Colombia’s Supreme Court said Monday it has removed a magistrate from the witness tampering case against former President Alvaro Uribe for omitting to report she used to work for his lawyer.
Senator Ivan Cepeda requested the removal of magistrate Cristina Lombana after she was forced to admit to journalist Daniel Coronell that she worked with Uribe’s defense attorney, Jaime Granados, in the 1990s.
Lombana was the lead investigator of claims that Uribe was trying to tamper former paramilitary fighters who had testified that the controversial politician and former Medellin Cartel associate formed a death squad in the 1990s when he was governor of his home province of Antioquia.
Cepeda, one of Uribe’s fiercest political rivals, published a book about Uribe’s alleged role in the formation of the Bloque Metro death squad that left at least 4,000 victims in Antioquia.

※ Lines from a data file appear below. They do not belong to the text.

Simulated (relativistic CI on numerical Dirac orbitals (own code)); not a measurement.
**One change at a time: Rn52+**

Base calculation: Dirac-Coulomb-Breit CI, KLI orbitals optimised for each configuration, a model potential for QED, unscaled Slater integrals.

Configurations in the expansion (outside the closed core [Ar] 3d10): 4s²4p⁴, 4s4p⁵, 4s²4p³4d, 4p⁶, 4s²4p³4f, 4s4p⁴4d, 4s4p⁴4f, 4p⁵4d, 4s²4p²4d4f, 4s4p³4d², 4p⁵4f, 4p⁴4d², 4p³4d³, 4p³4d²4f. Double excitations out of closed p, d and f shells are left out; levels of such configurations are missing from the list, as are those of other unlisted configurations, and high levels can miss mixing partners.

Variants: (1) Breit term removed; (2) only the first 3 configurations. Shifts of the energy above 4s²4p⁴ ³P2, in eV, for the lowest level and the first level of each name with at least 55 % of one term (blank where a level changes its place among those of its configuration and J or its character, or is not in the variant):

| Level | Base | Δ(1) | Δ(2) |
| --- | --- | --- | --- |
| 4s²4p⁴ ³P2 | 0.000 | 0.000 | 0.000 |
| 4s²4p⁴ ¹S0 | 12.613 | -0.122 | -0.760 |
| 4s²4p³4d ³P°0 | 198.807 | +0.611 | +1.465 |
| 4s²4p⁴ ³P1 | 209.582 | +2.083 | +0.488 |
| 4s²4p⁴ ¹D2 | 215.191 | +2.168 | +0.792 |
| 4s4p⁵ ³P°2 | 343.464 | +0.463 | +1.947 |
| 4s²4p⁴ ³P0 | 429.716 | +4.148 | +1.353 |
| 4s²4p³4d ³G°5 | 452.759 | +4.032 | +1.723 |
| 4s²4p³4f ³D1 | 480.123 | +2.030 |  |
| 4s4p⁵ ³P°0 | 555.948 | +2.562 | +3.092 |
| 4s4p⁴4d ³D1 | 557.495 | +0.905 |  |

The magistrate denied that her past work experience with Uribe’s lawyer constituted a conflict of interest, but the rest of the Supreme Court unanimously disagreed.
Lombana will also be removed from the witness tampering case against House Representative Alvaro Hernan Prada, an ally of Uribe, who allegedly helped the ex-president to coerce witnesses.
The court opened the investigation against the former President and leader of the far-right Democratic Center party in February last year.
Uribe initially sued Cepeda on claims the leftist Senator was tampering witnesses cited his book about Uribe’s ties to death squads, but the court found that “it seems it was the other way round” and opened a criminal investigation against Uribe.
Despite his former ties to the Medellin Cartel and multiple allegations tying him to crimes against humanity, the controversial former president has always been able to evade justice and become one of the most successful politicians in Colombia.